Today I'm meeting up with my career planning posse. We call ourselves the Gang of Five and we've been meeting periodically for about six years to share our career challenges and aspirations, our plans; seek and offer advice, support, and the critique as appropriate. The Gang is my personal board of directors, who collectively and individually I can call on when needed. As a result, I've advanced my thinking about my career journey, if nothing more than to make it far more intentional.

Earlier this summer, I got to talk with my friend and colleague, Greg Stevens at the American Alliance of Museums, about career planning. The result is this interview, published at Alliance Labs. Greg is a terrific proponent of career planning and development -- not surprising since he's the Director of Professional Development at AAM and the co-author of A Life in Museums: Managing Your Museum Career. Whether you work in museums or some other type of cultural institution, check out the book -- you'll find it packed with great insights and advice.

Now back to a personal board of directors.
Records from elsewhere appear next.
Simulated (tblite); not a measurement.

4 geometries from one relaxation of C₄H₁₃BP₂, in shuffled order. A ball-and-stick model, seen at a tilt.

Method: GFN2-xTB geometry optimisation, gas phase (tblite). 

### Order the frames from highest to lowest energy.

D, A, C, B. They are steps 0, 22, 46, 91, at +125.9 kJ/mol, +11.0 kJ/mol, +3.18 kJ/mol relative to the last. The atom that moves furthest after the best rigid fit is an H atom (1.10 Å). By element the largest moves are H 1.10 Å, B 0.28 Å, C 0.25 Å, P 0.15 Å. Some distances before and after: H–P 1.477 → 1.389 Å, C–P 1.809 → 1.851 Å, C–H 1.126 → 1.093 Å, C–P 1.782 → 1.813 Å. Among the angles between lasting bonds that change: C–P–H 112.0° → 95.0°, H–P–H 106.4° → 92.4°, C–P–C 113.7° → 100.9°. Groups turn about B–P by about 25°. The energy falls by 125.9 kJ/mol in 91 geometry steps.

This group of people that you invite to help you make strategic decisions about your career needs to be a mix of people who can see the landscape from a 30,000-foot level as well as offer on-the-ground advice for navigating it. This isn't the group that gathers after work to moan about work over a few drinks. That may eliminate your grad school BFF and it almost certainly eliminates family and those whose emotional connection to you sways their perspectives about you. For more thoughts about 'strategic' network building, read Herminia Ibarra and Mark Lee Hunter's "How Leaders Create and Use Networks."

A personal board of directors can be all about you and your career. In the Gang of Five, we're about each other's careers as much as we're focused on our own. We've helped each other with job searches, resume review, sorting out employee conflicts, and cheering on the various publishing projects three of us have been involved in (as well as comparing notes about publishers).

The point is you don't have to chart your career moves in a vacuum, nor should you (and I ought to know, since I spent a good part of my career doing so).  I still rely on my own counsel for many career decisions, but knowing I have four colleagues I can call on who know my career aspirations well enough to ask tough questions and offer some creative and sound advice is like having that extra blanket on a cold night.